- Mills book three bulk scrap cargoes from USA, UK
- Mills adjust rebar offers on BDT depreciation
Bulk scrap trading activity in Bangladesh resumed after a pause of almost over two weeks. Two of the major mills have reportedly booked cargoes over the last couple of days.
- Around 32,000 t of US-origin mixed bulk cargo was booked towards last weekend. The cargo comprised HMS 1&2 (80:20) at $513-515/t and shredded material at around $518-520/t CFR Chittagong basis.
- Another cargo from US for about 30,000t carrying a mix of shredded and HMS was heard concluded at a similar price levels.
- Another 32,000 t of bulk cargo was booked from UK comprising HMS 1&2 (80:20) at $495-500/t and shredded at $515-520/t CFR Chittagong basis.
Container imported scrap trade remains slow
The country’s other secondary mills and containerized scrap buyers are yet to receive any positive signs from the downstream sector. However, imported scrap offers have inched up slightly with very few deals heard to have concluded.
- Price indications for containerised shredded are now at $545-550/t CFR, up by $10 w-o-w.
- Around 2,000 t UK HMS 1&2 (80:20) was booked at $530/t CFR levels, up by $10/t w-o-w.
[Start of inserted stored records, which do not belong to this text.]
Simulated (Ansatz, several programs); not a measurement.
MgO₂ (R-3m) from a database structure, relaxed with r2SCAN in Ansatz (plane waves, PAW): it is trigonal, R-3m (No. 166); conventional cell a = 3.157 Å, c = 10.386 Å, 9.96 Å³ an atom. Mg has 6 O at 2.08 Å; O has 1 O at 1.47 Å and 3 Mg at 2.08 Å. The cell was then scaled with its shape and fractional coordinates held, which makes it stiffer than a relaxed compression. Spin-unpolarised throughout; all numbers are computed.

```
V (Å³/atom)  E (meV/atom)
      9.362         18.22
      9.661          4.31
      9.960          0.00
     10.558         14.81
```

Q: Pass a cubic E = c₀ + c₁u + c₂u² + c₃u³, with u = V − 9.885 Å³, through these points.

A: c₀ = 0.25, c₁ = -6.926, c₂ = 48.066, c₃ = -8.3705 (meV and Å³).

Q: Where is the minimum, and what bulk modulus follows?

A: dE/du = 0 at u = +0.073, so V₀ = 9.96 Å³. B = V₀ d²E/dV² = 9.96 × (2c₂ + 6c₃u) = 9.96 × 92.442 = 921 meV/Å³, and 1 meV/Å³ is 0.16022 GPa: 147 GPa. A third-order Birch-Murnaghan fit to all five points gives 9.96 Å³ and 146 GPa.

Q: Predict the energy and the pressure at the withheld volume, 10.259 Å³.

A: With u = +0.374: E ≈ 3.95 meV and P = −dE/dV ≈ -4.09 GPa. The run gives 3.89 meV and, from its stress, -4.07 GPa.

Mills adjust rebar offers amidst currency depreciation: The domestic market witnessed mixed trends due to currency volatility and construction material got costlier. Hence the end-users opted to wait and watch. As per SteelMint assessment, the major mills’ rebar (10-16mm) price assessment stood at BDT 85,000-87,000/t($954-977/t) exw Chittagong, including taxes, slightly up by BDT 1,000/t ($11/t). The country’s national currency devalued further against the US dollar. Currently, the Taka is being traded at 88.75 against the dollar, which was seen at 87.85 levels a week back.
Outlook: With the recent Turkish deal concluded at lower offers, market participants believe this must be a temporary hike for containers. However, suppliers continue to hold offers and do not expect a major correction in the near term.